Everything is an option

Published: Mon 30 August 2021
Updated: Tue 22 November 2022
By steve

In Markets.

30 Aug 2021

Navios Marine Acquisition

NMM via Trading View

This company, which is in the business of supplying all sorts of ships, had had a bad run lately. Over the last few days it has recovered. Its financials are a bit suspect. It has recently an at-the-market offering, which is favoured by the more … speculative stocks. Well, this sort of capital raise didn’t harm Tesla, so maybe it’s OK for NMM. You can read the latest SA piece here. It is certainly a very speculative bet.

Everything is an option

On a discounted dividend model, a company that earns nothing is worthless. But this is not true in the real world. A company that owns a goldmine which is not producing anything, because it’s marginal cost of production is less than the market price of gold, is not worthless. It is an option on gold prices rallying. The value of this sort of option is related for how long the options is available to be exercised, the volatility of the underlying (gold) and the current market price, together with the cost of extraction.

A lot of companies in the stock market are like this. They make no profits, but they may just be the next Apple. The vast majority will not be, of course, but a small investment in a lot of them might just be worth the investment.

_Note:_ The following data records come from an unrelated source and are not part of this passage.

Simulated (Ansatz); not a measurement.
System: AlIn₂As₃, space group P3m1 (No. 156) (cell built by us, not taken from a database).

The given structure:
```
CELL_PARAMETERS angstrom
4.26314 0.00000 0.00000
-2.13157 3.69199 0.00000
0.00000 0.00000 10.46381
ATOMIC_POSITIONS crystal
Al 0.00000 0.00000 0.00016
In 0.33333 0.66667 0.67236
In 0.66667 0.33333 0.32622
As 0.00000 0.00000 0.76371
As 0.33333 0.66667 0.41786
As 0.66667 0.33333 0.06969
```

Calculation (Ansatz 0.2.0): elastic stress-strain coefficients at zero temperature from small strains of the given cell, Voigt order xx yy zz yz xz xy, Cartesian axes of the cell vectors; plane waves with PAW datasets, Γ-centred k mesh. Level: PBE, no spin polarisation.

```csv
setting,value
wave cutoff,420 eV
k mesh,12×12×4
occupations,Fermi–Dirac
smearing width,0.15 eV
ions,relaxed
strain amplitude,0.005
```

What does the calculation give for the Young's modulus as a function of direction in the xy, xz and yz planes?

Unfortunately, it’s very hard to have a good model for this sort of value. It’s not just a question of using Mathematica rather than Excel. It’s that the inputs are just known unknowns.

Of course, it’s not only stocks without income (or, in some cases, without revenue). It’s every stock. SPACs have exploited this approach. The twist is that you pay the premium before you even know what the underlying is. But you receive a put, which you can exercise, to get your money back if you decide you think the option is overpriced.

It seems that the regulators think that SPACs look a bit too much like regular investment funds, but with fees which break the rules for this sort of product. Bill Ackman has come up with an idea for getting around this that seems pretty good to me. He’s offering investors in his original SPAC nil-paid transferrable rights which can be exercised when he announces his target acquisition. You can read a bit about this here. There was a good article about this in the Economist this weekend, but it’s paywalled.

Market update

Markets are still trending sideways. The plunge in oil has reversed. Some international indexes have recovered. There seems to be some evidence that the backwardation in oil futures is closing. It doesn’t make sense to me that a few years out you will be able to buy oil for $54 a barrel. We’re not close to running the economy on wind power yet.

Normal service will be resumed soon.